This will place '0000' in b variable 
The correct result is to place '0' in b variable

So in this case the '+?' is treated as '+"

BTW when omitting the '\n?' from the beginning of the regexp the problem is gone and the correct assignment is made to b - '0'
User Comments: ferrieux added on 2014-12-31 15:05:05:
Agreeing with the analysis, closing accordingly.

ysch added on 2014-12-29 21:43:14:
> Hi, I have seen a bug in regexp matching. 
No, you didn't. ;)

> I verified VS external regexp engines that indeed im not mistaken.
Other engines are irrelevant here.

From man re_syntax:
---
In the event that an RE could match more than one substring of a given string, the RE matches the one starting earliest in the string. If the RE could match more than one substring starting at that point, its choice is determined by its preference: either the longest substring, or the shortest.

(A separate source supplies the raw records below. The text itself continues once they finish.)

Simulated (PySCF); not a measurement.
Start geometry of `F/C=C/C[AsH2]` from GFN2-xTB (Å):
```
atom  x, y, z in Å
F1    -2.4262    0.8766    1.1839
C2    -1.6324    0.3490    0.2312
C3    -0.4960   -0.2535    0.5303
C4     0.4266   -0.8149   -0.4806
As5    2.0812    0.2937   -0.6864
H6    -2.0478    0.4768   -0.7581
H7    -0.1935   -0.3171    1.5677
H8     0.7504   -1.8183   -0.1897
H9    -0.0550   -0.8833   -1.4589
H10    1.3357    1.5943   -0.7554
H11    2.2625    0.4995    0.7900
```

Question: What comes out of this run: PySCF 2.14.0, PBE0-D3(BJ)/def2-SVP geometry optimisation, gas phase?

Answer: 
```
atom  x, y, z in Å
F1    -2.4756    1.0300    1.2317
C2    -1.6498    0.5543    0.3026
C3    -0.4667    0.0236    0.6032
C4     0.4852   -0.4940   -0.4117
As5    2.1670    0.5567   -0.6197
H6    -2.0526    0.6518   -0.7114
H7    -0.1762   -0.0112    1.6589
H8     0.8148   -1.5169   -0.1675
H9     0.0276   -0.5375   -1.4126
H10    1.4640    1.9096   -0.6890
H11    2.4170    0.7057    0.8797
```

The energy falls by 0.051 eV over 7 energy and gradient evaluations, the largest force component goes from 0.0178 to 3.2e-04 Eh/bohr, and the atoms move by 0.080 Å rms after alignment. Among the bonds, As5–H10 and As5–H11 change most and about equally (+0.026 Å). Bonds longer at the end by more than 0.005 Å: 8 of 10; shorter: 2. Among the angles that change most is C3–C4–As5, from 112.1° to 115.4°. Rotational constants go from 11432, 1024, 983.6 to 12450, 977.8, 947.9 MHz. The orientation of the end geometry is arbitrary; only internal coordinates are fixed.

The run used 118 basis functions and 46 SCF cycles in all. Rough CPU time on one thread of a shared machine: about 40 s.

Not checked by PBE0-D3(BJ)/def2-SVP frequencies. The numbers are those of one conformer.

Most atoms, and all constraints, have no preference. A parenthesized RE has the same preference (possibly none) as the RE. A quantified atom with quantifier {m} or {m}? has the same preference (possibly none) as the atom itself. A quantified atom with other normal quantifiers (including {m,n} with m equal to n) prefers longest match. A quantified atom with other non-greedy quantifiers (including {m,n}? with m equal to n) prefers shortest match. A branch has the same preference as the first quantified atom in it which has a preference. 
---
Your RE starts with quantified atom with normal quantifier (\n?), so this atom prefers longest match. As your RE consists of single branch, "it has the same preference as the first quantified atom in it which has a preference" --- longest match.

So, it's not a bug. So, your RE should have been: \n??(0+?)